There is a collection of books I treasure, ten volumes of The Junior Classics, The Young Folks’ Shelf Of Books. Each volume is covered in a different color and features a variety of subjects, Fairy Tales, Heroes, Adventure, History, etc. But my favorite volume is number ten, with its worn orange cover and well-loved pages. This one has the poetry.
Mother had these books as a child, as they are copyright 1938 and she is circa 1936. This tenth volume was carried by her youngest brother, Butchie, to The Houston School in Mt. Airy in Philadelphia. I know this because that’s what’s written in my grandmother’s hand in pencil inside the cover.

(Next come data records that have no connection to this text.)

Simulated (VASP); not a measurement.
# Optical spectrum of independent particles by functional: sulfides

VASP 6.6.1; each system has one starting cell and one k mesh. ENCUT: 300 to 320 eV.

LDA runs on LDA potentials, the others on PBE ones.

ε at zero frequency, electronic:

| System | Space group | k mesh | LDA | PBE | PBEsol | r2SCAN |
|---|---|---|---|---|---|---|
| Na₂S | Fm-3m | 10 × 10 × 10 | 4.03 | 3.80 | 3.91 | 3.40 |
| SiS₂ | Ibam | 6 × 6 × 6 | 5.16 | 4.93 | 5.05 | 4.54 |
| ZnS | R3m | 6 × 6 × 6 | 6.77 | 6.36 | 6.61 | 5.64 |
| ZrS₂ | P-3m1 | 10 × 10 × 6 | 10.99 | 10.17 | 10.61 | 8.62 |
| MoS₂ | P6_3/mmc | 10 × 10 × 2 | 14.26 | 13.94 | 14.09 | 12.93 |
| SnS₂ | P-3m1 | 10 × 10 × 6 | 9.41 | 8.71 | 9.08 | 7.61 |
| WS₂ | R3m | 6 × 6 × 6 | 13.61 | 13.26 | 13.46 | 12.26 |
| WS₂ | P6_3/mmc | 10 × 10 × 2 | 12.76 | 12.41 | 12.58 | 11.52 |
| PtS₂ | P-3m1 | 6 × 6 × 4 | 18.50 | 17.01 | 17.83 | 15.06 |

When I was small my mother read to us from this book, everything from nursery rhymes and funny verses to The Ride Of Paul Revere, O Captain, My Captain, and Nancy Hanks. Mother loves poetry and some favorites she wrote out longhand in her beautiful handwriting.
One selection is preserved perfectly, having been folded and tucked between the pages of this volume. The First Snowfall by James Russell Lowell deals with winter, death and loss. I share it with you here today, including my own reading of the poem from Mother’s handwritten page.
I don’t feel the need to write an analysis, the poem can stand alone and speak for itself. The theme is truly a musing on mortality, and my love for the poem and for my mother are comment enough.
The snow had begun in the gloaming, and busily all the night
Had been heaping field and highway with a silence deep and white.
Every pine and fir and hemlock wore ermine too dear for an Earl,
And the poorest twig in the elm tree was ridged inch deep in pearl.
From sheds new-roofed with carrara came chanticleer’s muffled crow
The stiff rails softened to swan’s down and still fluttered down the snow.
As I stood and watched by the window the noiseless work of the sky,
The sudden flurry of snow birds like brown leaves whirling by,
I thought of a mound in sweet Auburn where a little headstone stood
How the flakes were folding it gently as did Robin the babes in the wood.
Up spoke our own little Mabel, saying “Father, who makes it snow?”
And I told of the good all-Father who cares for us here below.
Then with eyes that saw not, I kissed her, and she kissing back could not know
That my kiss was given to her sister, folded close under deepening snow.